Gill has been involved in camp ministry since her college days, so when offered the job of program director for Living Water Children's Camp she couldn't turn it down. But this camp was different from what she'd been a part of in the past.
Living Water Retreat is a ministry to prisoners in the Harrisonburg prison complex. The camp ministers to children of prisoners.
Living Water ministries runs two five-day camping adventures for children of prisoners and other disadvantaged children in the Harrisonburg area. The camp is set up at Hone Quarry in George Washington National Forest.
Children and staff set up teepees, cook over an open fire and live without running water for five days. The first week, June 11-15, 19 second through fifth graders joined Gill and five other staff members for a week of fishing, swimming, hiking and learning about Jesus.
Gill, as program director, choose the theme "Soaring for the Savior" for this summer's program. Along with hearing Bible stories and singing camp songs, children learned about birds and made birdhouses.
"Camp ministry is a very intense experience," said Gill. "When you live with a small group of people in a teepee for five days you have to be real with each other."
Gill loves camp ministry for this reason. "There isn't another place where we have to be as honest with each other as you do in a camp setting," she said. "It's a special opportunity for ministry."
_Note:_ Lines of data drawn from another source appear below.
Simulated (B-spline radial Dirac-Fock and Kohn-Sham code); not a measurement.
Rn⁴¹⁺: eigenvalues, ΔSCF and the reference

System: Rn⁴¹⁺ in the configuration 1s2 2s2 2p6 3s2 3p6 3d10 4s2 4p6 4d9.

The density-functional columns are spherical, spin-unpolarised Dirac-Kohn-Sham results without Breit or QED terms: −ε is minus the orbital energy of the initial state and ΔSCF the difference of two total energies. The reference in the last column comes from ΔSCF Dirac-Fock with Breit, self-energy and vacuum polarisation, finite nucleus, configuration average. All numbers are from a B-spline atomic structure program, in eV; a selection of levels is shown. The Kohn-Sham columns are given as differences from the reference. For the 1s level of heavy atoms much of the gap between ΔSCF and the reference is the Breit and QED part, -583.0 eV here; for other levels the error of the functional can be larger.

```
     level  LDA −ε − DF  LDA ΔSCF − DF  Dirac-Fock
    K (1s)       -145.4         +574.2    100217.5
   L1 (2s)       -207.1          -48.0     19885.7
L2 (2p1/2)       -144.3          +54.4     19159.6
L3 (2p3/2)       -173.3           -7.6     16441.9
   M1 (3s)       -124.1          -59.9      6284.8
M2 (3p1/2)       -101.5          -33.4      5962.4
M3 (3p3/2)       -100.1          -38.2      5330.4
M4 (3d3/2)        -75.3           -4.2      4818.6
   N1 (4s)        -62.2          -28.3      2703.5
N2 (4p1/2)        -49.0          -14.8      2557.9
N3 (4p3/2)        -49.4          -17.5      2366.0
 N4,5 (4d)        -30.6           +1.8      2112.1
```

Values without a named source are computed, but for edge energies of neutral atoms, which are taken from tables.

Gill, who just completed her first year of study at Eastern Mennonite Seminary, planned all the devotional times and gave most of the messages during campfire in the evening and what she called "Jesus Story" time each morning.
Camping ministry includes numerous challenges. "Many of the children the first week had never been away from home before," said Gill. "But I'm proud to say that we took 19 children to camp on Monday and they all stayed the whole week."
This camp also had children who came from a variety of backgrounds. "For many of these children their first reaction to something that is unfair is to throw something or hit someone," said Gill. "We helped the children resolve conflict peacefully. This showed them how to live out the faith we talked about all week."
"I serve in camp ministry because I love seeing people's lives change," she added, "but I'm always amazed at how my own life is changed in the process."